The Difference Between Cat Food and Good Diction

As a person who records commercials and voice overs virtually every day, I pay attention to them when they come on air. 

Yeah, I’m the freak who listens to the commercials on the radio and analyzes the voice-overs on television shows.  Example?  Whoever does the VO for Undercover Boss Canada needs a tune-up. He sounds like he’s reading from the announcer handbook.  It should sound effortless not like you’re building a pyramid alone. But I digress.

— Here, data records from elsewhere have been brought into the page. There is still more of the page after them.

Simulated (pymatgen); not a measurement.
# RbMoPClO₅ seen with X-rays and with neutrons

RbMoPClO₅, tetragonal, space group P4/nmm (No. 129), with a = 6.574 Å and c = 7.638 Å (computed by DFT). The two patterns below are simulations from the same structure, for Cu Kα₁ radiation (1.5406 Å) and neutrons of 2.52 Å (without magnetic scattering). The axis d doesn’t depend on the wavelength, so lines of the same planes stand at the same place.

Lately I’ve been hearing a lot of what my former colleague ( and voice-over hero ) Bob Magee used to call “cat food”.  It’s the spitty sound of someone’s lips and throat as if they were eating wet Fancy Feast. Too much saliva. And I can imagine that a producer who records this type of spot thinks it’s good because it can sound crisp.  But the click of a wet throat isn’t the same as a sharp bite on a consonant.  One takes technique. The other takes eating a donut just before the mic goes on.

I could go on and on about commercials. I love them, loathe them and I’m interested in them. I know first hand how a concept gets watered down or becomes average because of clients’ insistence on same-old-same-old or something that’s not radio friendly. But delivery is another animal altogether.  And it ought not contain any cat food unless you’re selling it.